Routines Matter for Compassion at Work

As organizational researchers, we have a unique interest in understanding how compassion can be unleashed or stifled in human communities. An organizational lens attunes us to the important role played by routines and practices  in  “grooving” the ways we interact with one another. By routines we mean the recurring, repeated patterns of action that typify a particular organization or unit (Feldman & Pentland, 2003). Many organizational researchers think routines are key to an organization’s capability to reliably produce products and services  (e.g., Nelson & Winter, 1982) and  we see routines as part of the key to understanding an organization’s one time (Dutton et al, 2006) or ongoing capability for compassion (Lilius et al., 2011; Grant et al., 2008).

When thinking of which routines matter for compassion, our research and the research of others (particularly  the wonderful dissertation research by Laura McLelland suggest that 3 clusters of routines are particularly important.

Selection  and reward routines: Does your organization have reliable means for identifying individuals who are likely to be relationally skilled and empathetic? Are these the people who are selected as employees? When people help in a skilled fashion, are they rewarded for helping each other?

Socialization routines: Are people brought on board in a way that it is easy for them to connect to one another in meaningful ways? For example, are newcomers quickly connected to people who can help them do their work and are they introduced in ways that facilitate identification of authentic strengths (Baker & Dutton, 2006)?

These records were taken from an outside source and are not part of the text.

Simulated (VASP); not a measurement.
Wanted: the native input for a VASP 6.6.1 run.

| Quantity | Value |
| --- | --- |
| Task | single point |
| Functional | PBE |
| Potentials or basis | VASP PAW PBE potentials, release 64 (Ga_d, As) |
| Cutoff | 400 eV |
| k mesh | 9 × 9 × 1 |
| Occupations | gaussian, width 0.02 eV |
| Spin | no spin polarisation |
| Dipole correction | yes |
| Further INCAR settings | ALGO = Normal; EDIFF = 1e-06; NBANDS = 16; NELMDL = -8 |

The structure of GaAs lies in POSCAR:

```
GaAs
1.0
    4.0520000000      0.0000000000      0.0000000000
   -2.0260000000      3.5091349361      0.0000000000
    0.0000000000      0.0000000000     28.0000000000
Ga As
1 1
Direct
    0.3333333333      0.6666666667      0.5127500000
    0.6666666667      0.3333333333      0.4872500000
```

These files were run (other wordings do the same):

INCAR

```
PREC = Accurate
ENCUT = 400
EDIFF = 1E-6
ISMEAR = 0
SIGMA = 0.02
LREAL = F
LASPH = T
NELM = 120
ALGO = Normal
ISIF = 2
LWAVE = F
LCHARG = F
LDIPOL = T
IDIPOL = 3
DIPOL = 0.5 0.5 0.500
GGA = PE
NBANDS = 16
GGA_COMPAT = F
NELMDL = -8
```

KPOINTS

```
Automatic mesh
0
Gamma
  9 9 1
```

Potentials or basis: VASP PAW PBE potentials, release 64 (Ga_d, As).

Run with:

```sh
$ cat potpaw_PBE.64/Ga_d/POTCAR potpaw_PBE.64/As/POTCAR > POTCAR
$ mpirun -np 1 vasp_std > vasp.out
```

Support routines:  Does the organizations have routines that facilitate employee-to-employee giving when an employee is suffering in some way? These kinds of routines can include routinized ways of notifying others if an employee is in need and also providing timely and relatively easy access to resources that could meet the need.

Routines matter for people at work who are in pain, because they facilitate ways for others to notice, feel and respond. We hope you are working in an organization where these forms of routine readiness are present and well-practiced.

If you wish to gauge how likely your organization is to be compassionate, take the compassionate organizations quiz.

 

References 

Baker, W. and J. Dutton.  (2006). Enabling Positive Social Capital.  In J. Dutton and B. Ragins (eds.) Exploring Positive Relationships at Work: Building a Theoretical and Research Foundation (Lawrence Erlbaum Publishers).

Dutton, J., M. Worline, P. Frost and J. Lilius. (2006) Explaining Compassion Organizing, Administrative Science Quarterly, 51, 1, 59-96.

Feldman, M. and B. Pentland. (2003) Reconceptualizing organizational routines as a source of flexibility and change. Administrative Science Quarterly, 28: 98-118.

Grant, A.M., J. Dutton, and B. Rosso. (2008). Giving Commitment: Employee Support Programs and the Prosocial Sensemaking Process, Academy of Management Journal, 51, 5, 898-918.

Lilius, J.  M. Worline, J. Dutton, J. Kanov, and S. Maitlis. (2011). Understanding Compassion Capability, Human Relations, 64, 7, 873-891.

McClelland, L.E. (2012). From Compassion to Satisfaction: Examining the Relationship between Routines that Facilitate Compassion and Quality of Service. Dissertation, Emory University.

Nelson, R.R. and S. G Winter. (1982). The Schumperterian tradeoff revisited. American Economic Review, 72: 114-133.